If you imagine that extract-readings just does something like walk through all readings and return a map of the temperatures it picks up, then this will collect all readings from a jar and return a hash-map containing the year parsed and the mean temp. for that year- Quite neat for about 20 lines of Clojure.

With the ability to peek through the tar into the GZip and through the compression into the text, we can start writing extract-readings. The easiest thing to do, would be to have a for-loop run through every line of the GZips and merge those line into 1 huge sequence, giving is a line-seq of all the GZips. The problem however, is that Java spends 2 bytes per char in a String. If we apply the math to the set from 2002. It goes like this

77 Mb Tarball => 10.000 Gzips weighing 360 Mb => Strings worth at least 3.6 Gb

That means for a weak system as mine, I'm down from the count once we reach 1950. So that deprives me of the luxury of picking columns out at the higest level of the parser, meaning my extract-readings function needs to be more specific than just pulling out 1 line at a time:

(defn extract-readings
  [tarstream stn-ids wban-ids]
  (->> (Double. (nth (cols data) 3))
       (for [data (rest (line-stream tarstream file))])
       (for [file (repeatedly #(.getNextEntry tarstream))
             :while file
             :when (let [[_ stn wban] (re-find #"(\d+)-(\d+)" (.getName file))]
                     (and (not (.isDirectory file))
                          (or (stn-ids stn) (wban-ids wban))))])
       flatten))

If you're new to ->> thats probably not easy to read. First I know that I want to work on every line of each file, so I pull out the 4.th column from calling 'cols' on that line. Cols just splits on spaces. And then I cast that to a Double. That expression is then fed to the first for loop which runs through all of the lines in the file where file is the result of the final for loop. The final for loops runs through all the entries in the tarball, picking out those entries which are not directories and are in the valid stations list, ie. stn-ids & wban-ids respectively.

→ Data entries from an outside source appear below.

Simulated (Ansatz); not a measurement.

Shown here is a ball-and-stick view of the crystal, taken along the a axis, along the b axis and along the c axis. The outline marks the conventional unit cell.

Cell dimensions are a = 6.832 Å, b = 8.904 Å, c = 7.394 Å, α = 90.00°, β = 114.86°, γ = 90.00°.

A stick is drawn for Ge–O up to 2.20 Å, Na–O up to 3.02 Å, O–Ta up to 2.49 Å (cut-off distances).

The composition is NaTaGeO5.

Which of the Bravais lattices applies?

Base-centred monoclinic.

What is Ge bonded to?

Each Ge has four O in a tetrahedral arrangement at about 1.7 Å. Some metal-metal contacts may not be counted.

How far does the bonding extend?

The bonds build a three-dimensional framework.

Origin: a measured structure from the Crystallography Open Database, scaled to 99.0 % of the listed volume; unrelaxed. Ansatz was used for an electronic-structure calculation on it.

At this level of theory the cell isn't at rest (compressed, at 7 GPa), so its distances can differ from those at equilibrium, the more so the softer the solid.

Currently we're running about 30 lines of Clojure and we've already got our main data extraction function set up. On the JVM we have several options when wanting to process data concurrently: Agents that carry state in asynchronized processes, futures that are just threads, promises and more. For this job there were two ways which seem appealing: Either LinkedBlockingQueue or a Parallelized map. I opted for #2. Pmap walks the data using a 'sliding window' approach, meaning if a thread is falling too far behind pmap will wait - This is good because of the heavy memory load inherent to this challenge. With LinkedBlockingQueue you have to decide on a number of workers but with pmap you just have to think in chunks - ie. how big do I want them? For this job its a no-brainer: A chunk = A tarball.


Ready to Launch

Now with the above functions implemented you have very free hands to decide how you want to attack the data, show/save the output etc etc, here's one way to go:

(defn process-weather-data
  [dataset history-file]
  (let [stations   (northern-stations history-file)
        stn-ids    (disj (set (:stn stations))  "999999")
        wban-ids   (disj (set (:wban stations)) "999999")
        dataset    (->> (File. dataset) file-seq (filter #(.isFile %)) sort)
        headers    [:stn :wban :yearmoda :temp]
        result     (->> dataset
                        (pmap #(process-tarball % stn-ids wban-ids headers))
                        doall)]
    (spit "result" (sort-by :year result))))

(my runtime: 1 hour 20 minutes)

First we pull out the stations on the Northern Hemisphere and break that down into 2 sets (for fast comparisons). Then from both of those I disjoin "999999" which per convention is an empty field (see the README on NOAA). Then I take the path 'dataset' and mangle it into a sequence of the files, sorted by ascending order. The sort is nice because 1) It allows me to track progress, 2) The 2 largest data-sets will only have 2 threads running instead of 4 for the majority of the time. Then I manually define some headers, it wouldn't be hard to rip them from a tarball, but there's no need. Finally I start off the process calling pmap which launches 4 threads.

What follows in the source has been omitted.